“Clow-dia,” I say once. Twice. A third time. Defeated, I say the Americanized version of my name: “Claw-dee-ah.” Finally, Siri recognizes it. Having to adapt our way of speaking to interact with speech-recognition technologies is a familiar experience for people whose first language is not English or who do not have conventionally American-sounding names. I have now stopped using Siri, Apple’s voice-based virtual assistant, because of it.
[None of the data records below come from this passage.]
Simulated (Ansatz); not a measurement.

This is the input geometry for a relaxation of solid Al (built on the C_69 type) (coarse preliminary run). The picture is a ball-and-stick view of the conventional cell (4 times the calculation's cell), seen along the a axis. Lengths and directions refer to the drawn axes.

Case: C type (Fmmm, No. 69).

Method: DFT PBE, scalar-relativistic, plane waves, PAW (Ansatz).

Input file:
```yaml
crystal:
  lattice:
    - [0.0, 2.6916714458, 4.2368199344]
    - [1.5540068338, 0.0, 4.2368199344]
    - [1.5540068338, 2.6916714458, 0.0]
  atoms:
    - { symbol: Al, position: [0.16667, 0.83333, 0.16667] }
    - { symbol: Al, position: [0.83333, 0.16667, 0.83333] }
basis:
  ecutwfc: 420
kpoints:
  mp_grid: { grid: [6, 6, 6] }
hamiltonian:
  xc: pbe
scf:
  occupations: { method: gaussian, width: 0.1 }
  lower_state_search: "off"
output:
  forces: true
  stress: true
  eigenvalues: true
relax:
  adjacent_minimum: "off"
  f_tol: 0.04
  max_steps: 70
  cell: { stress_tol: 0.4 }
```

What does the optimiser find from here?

The growth of this tech in the past decade—not just Siri but Alexa and Cortana and others—has unveiled a problem in it: racial bias. One recent study, published in the Proceedings of the National Academy of Sciences USA, showed that speech-recognition programs are biased against Black speakers. On average, the authors found, all five programs from leading technology companies, including Apple and Microsoft, showed significant race disparities; they were roughly twice as likely to incorrectly transcribe audio from Black speakers compared with white speakers.
This effectively censors voices that are not part of the “standard” languages or accents used to create these technologies. “I don’t get to negotiate with these devices unless I adapt my language patterns,” says Halcyon Lawrence, an assistant professor of technical communication and information design at Towson University, who was not part of the study. “That is problematic.” For Lawrence, who has a Trinidad and Tobagonian accent, or for me as a Puerto Rican, part of our identity comes from speaking a particular language, having an accent or using a set of speech forms such as African American Vernacular English (AAVE). Having to change such an integral part of an identity to be able to be recognized is inherently cruel.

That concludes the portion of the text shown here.